It seems like an eternity ago that I was walking down the aisle saying "I do" to the rest of my life, and not one moment goes by that I don't think about that day and the commitment we made. It's strange how life now gets in the way and tries to distort your views and get into the center of your marriage where God should be. I've learned that things are always easier when you stay in His will, and we've found that the first year is much more of a blessing when you leave Him do His work.
But, times get hard. It's not always easy. It feels like ages ago that I held him. I remember about three weeks ago when he told me the burden that he had. I really didn't think it would hit me the way it has. Being as independent as I always have been, it couldn't be that big of deal if God had given him the burden to go on a mission trip. Besides, in February, right after we were engaged, he had gone on a 10-day mission trip to Jamaica, and though it was hard being away from him, it wasn't that difficult. God lightened the load.
This time is different... As the day of his departure approached, the heaviness inside of me grew, and I could tell it wasn't going to be easy this time. The separation was going to be harder than I could imagine. I read "The two shall be as one..." over and over in the Bible, and each time I read it, it cut even deeper. I have a deeper understanding and appreciation for my marriage now and for what God has put together. It is nothing good in me; it's what He has done in us.

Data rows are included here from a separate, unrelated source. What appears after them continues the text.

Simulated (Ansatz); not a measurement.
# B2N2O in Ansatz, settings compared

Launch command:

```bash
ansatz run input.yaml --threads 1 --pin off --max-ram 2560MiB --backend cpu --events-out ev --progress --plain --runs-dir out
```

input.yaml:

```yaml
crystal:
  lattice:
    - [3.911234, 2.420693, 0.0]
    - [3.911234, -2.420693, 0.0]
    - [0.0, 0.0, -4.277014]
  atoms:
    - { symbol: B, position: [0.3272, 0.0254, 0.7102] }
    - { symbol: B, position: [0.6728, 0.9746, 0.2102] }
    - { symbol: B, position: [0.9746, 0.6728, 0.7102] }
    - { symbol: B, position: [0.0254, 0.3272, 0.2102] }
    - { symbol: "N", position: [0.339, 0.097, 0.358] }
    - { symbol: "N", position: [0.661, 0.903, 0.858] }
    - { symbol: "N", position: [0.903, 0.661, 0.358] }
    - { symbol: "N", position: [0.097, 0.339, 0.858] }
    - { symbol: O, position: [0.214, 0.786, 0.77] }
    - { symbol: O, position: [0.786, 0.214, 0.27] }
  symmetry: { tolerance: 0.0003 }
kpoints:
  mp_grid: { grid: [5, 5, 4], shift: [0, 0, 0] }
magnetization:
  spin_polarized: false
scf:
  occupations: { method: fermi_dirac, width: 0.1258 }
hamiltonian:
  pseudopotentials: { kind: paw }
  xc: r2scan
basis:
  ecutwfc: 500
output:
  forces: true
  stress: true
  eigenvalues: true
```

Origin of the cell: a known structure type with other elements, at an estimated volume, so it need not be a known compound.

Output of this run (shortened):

Having him leave this morning changed something in me... Something about him not being here hurts more than I can put into words. The tears come without discussing it, the pain overcomes me at any given moment, and the emptiness I feel is so overwhelming. I know the Lord has called him to be in Alaska, telling the people of that beautiful state about his calling to do the Lord's work, and I firmly believe that should anything happen to him that I know I will see him again one day because he and I have a great hope in Jesus Christ as we both have a time and a place where we met Him. However, what I'm going through now is something I can't explain... I'm not certain if the Lord has something for me to do, other than pray, or if He is telling me something, or if this is just the heart of a woman...
My prayer is that I learn to be dependent on the Lord for strength, because though I am, this feeling of loss or emptiness is what the devil does to make me doubt what my Lord can do. Jesus is all I need. He is my everything, and though He has blessed me with an amazing husband, my thoughts should remain upward. Please help me pray for strength this week, until next Tuesday the 14th when Brian comes home. Also pray for Brian, for a safe and blessed trip, for the Lord's will to be done, and for his divine purpose in all of our lives to be fulfilled.